Trying to concat two strings that have been allocated using malloc doesn't seem to work, but if the variables are changed to John[4] and Carter[6] then it works?

Are there any alternatives besides changing the variables to "arrays"?

#include <stdio.h>
#include <string.h>
#include <stdlib.h>

int main(void) {
  char* John = malloc(4);
  char* Carter = malloc(7);

  John = "John";
  Carter = "Carter";

  strcat(John, Carter);
  printf("%s\n", John);

  return 0;
}

CodePudding user response：

#include <stdio.h>
#include <string.h>
#include <stdlib.h>

int main(void)
{
    char* John = malloc(11); // This should hold enough space: 10   1 for '\0'
    char* Carter = malloc(7);
    
    strcpy(John, "John");
    strcpy(Carter, "Carter");
    
    strcat(John, Carter);
    printf("%s\n", John);
    
    // Release memory when done
    free(John);
    free(Carter);
}

Output:

JohnCarter

CodePudding user response：

What does a string literal mean?

“John” tells the compiler the store the for letters and a zero byte somewhere, preferably in read-only memory, and give you a pointer to that memory. So what have you done:

1. You allocated a pointer to 4 bytes. Not enough for the string “John”, it needs five bytes. You stored the pointer in the variable John.
2. You stored five bytes “John” in read-only memory, took a pointer to that memory, and stored that pointer in the variable John, overwriting the previous pointer.
3. You called strcat, which tries to copy “Carter” to the end of “John” in read-only memory. Since it’s read-only memory, it crashes. If it didn’t crash, it would write 7 bytes somewhere into memory that is used for something different. That would be worse.
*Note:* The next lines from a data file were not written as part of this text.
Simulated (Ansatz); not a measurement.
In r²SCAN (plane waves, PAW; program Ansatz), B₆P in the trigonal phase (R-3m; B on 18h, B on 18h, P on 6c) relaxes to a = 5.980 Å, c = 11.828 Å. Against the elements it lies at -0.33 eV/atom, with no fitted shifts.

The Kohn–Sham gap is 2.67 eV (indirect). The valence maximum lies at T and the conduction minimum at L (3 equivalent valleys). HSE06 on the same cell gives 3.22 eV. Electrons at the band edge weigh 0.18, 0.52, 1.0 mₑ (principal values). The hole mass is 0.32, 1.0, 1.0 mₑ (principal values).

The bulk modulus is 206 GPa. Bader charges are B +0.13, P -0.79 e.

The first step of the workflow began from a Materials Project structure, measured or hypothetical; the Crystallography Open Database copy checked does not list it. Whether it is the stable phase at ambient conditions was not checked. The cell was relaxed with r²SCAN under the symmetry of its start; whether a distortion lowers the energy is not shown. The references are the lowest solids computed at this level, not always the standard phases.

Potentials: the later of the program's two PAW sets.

CodePudding user response：

For starters the program produces memory leaks because at first a memory was dynamically allocated

char* John = malloc(4);
char* Carter = malloc(7);

and its addresses were assigned to pointers John and Carter and then these pointers were reassigned with addresses of first characters of string literals.

John = "John";
Carter = "Carter";

So the addresses of the allocated memory are lost.

Moreover the pointer John shall point to a memory large enough to store the concatenated result string.

The program can look the following way

#include <stdio.h>
#include <string.h>
#include <stdlib.h>

int main(void) 
{
    char *John = malloc(12);
    strcpy( John, "John " );

    const char *Carter = "Carter";

    strcat( John, Carter );
    
    printf("%s\n", John);

    free( John );
    
    return 0;
}

Its output is

John Carter